“There is really no greater or more persistent folly…than to be excited and annoyed by the fatuities of the world.”
— Michel de Montaigne
That was today’s quote from the Happiness Project. I thought it was very relevant and says a lot about my situation these days. I am overwhelmed by work (I’m booked every day for the next three weeks). I have just received a disappointing comment from my group-mate, which made me doubt myself. And, I have yet to confirm my summer internship. I was frustrated.
Then, the quote made me looked hard at my busy calendar, looked at the bizarreness of it, and I laughed. Why bother, really? Why do I always fall into that trap of making my life more exciting (and stressful) by the ups and downs of it? Come to think of it, this entire episode doesn’t really matter. Sigh, having a controlled grip of my emotions when it is necessary is still something I’m a novice at. (I vented my frustrations with this aspect of my life in a previous post).
Anyway, after dinner, I sat quietly in front of a bunch of flowerless shrubs, heaved a deep breath and reflected calmly. A thought came to my mind.

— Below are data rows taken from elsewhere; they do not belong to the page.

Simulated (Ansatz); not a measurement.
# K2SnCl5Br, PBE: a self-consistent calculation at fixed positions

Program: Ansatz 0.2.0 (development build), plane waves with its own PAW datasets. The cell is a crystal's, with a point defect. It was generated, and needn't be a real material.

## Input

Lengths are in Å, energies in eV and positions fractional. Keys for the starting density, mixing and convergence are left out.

“Hey, what if in all these problems I have with my teams, no one is actually in the wrong? What if good interpersonal relationships is just a matter of flexibility? Maybe, there is no hard template to be a good leader. It all depends on your groupmates.”
Throughout these four months, I kept pondering on how to be a good leader. I borrowed books on leadership by Warren Bennis and Philip Hesketh, books on the power of NLP and to be a results-driven leader. I even bought a book by Jack Welsh, which I have yet had the time to read. Should I be authoritative? Should I be more of a team-player? Should I be specific about deadlines? Should I be more managerial, or should I be more coach-like? Should I do more work, or should I inspire them to do work?
My reflection brought to light that somehow or rather, I subconsciously experimented with my four project groups this semester.
In one, I had already delegated the role to another. Thus, with other proactive members in this group, I am able to play a somewhat lackadaisical teammate in this group. I do my share of work, but nothing more.
In the other three, I took a more active role as their leaders. But, the question is what kind of leader I chose to be in those groups.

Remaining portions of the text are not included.